Formulation of the Claim

Mobilizing societies requires channels for transmitting knowledge and spaces for free debate.

Explanation

Arkoun holds that ideas alone are not sufficient to produce a social effect. Knowledge needs pathways by which it can reach people, and it also needs a domain that allows it to circulate, be challenged, and be questioned.

This means that transformation is not to be understood as the direct result of the mere existence of an idea, but rather as the fruit of a connection between intellectual production and the structure of reception and dialogue. Hence the importance of the channels that transmit knowledge, and the importance of debate as a condition for its efficacy in society.

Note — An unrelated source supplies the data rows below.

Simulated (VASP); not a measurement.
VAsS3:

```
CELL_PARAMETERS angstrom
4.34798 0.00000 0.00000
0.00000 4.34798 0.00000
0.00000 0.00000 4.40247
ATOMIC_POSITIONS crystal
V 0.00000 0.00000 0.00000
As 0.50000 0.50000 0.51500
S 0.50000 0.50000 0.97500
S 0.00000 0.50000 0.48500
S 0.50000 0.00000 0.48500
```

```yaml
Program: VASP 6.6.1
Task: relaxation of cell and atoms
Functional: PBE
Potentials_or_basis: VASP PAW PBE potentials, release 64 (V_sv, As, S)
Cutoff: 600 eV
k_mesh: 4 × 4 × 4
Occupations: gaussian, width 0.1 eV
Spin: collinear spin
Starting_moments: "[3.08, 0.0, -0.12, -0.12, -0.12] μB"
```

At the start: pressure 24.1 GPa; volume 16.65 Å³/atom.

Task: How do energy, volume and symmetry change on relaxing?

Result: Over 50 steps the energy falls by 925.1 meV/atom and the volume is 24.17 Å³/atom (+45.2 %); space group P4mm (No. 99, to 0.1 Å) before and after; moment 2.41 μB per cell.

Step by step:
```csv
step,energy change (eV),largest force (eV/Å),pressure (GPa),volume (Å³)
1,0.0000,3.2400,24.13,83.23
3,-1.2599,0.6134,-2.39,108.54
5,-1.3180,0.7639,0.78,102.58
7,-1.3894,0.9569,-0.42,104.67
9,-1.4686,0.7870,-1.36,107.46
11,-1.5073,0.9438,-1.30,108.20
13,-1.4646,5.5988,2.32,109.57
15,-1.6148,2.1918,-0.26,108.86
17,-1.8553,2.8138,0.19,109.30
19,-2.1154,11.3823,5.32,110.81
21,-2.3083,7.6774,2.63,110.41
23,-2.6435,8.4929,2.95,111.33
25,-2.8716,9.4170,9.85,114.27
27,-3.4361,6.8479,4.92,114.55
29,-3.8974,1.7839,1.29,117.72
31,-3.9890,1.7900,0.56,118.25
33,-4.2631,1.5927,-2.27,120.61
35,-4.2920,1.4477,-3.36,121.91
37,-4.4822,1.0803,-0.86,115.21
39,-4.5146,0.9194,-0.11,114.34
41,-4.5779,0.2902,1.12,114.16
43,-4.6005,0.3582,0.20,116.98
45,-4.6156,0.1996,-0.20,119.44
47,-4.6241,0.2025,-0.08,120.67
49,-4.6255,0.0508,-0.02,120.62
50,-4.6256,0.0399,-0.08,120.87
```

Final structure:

Its Place in the Book’s Argument

This atom falls within the broader thesis Arkoun presents concerning the limited impact of thought when it remains confined within theoretical formulation. The issue is not the validity of the idea alone, but the possibility of its social circulation within spaces that allow transmission, understanding, and disagreement. For this reason, this atom is connected to what appears in the book concerning the relationship between thought and society, and concerning the conditions under which knowledge discourse reaches the public sphere.

Limits of the Claim

This atom should not be made to say more than it does: it does not offer a detailed conception of the form of the channels or their institutions, nor does it spell out the mechanisms of debate or its regulations. Nor does it claim that opening debate is by itself sufficient to achieve transformation; rather, it is limited to pointing to a necessary condition for the efficacy of knowledge.

Brief Evidence Passage

Knowledge should be developed through channels in which jurists, intellectuals, and judges circulate knowledge and ideas. It also does not spread in society unless there are means that convey it to people, whether among Muslims or among Jews and Christians. Arkoun therefore distinguishes between the mere existence of knowledge and its capacity to become an active force within the community.